This reality gives Taoism a special resonance for me.  Conforming ourselves to the movement of heaven means recognizing all these various factors as they come to a point in an individual life, our life.  Attunement rather than atonement.  We scan the heavens, using the I Ching, the Tao Te Ching, our minds and discern where to adapt and where to use the times as leverage for our choices.  Even a perfectly attuned Taoist, a sage, may have no result in their life if the times and the heavens have no room for their ambitions.

leaves.jpg

Thus, we can only choose.  Our choices, not the results, define our regrets.  If we choose paths consistent with our values and our authentic Selves, then we will have only the right regrets.   Why?  Because we will have not betrayed who we are and we  will not have betrayed those values we clasp to our hearts.  The results come from the movement of the heavens as  our choices either align with them or bump into their hard reality.
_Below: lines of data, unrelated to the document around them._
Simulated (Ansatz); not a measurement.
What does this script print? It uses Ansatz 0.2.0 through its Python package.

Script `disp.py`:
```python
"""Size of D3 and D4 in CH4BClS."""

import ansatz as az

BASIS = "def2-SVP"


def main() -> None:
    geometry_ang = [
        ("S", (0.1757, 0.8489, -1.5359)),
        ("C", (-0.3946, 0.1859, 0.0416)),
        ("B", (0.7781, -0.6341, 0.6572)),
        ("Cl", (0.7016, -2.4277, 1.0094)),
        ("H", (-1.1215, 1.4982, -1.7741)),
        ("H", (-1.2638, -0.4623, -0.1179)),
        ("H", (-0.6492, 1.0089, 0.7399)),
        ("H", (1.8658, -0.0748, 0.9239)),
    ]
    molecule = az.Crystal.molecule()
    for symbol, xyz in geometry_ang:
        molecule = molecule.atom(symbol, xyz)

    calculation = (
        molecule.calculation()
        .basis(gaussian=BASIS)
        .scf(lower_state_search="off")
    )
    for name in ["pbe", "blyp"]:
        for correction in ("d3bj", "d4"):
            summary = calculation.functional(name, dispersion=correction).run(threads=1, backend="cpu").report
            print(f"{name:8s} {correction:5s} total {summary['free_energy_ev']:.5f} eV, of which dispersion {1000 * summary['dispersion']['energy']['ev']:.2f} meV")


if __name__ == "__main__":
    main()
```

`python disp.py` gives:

It may be that I have added one step too many.  If we align ourselves with the Tao, the movement of heaven, then our values may be of no importance.  If a value serves to set one in conflict with the movement of heaven, then, if I understand the Tao, it can force one out of alignment with the Tao.  This can violates conforming ourselve to the movement of heaven.

This is what I mean when I say life does not need meaning, it is meaning; life does not need purpose, it is purpose.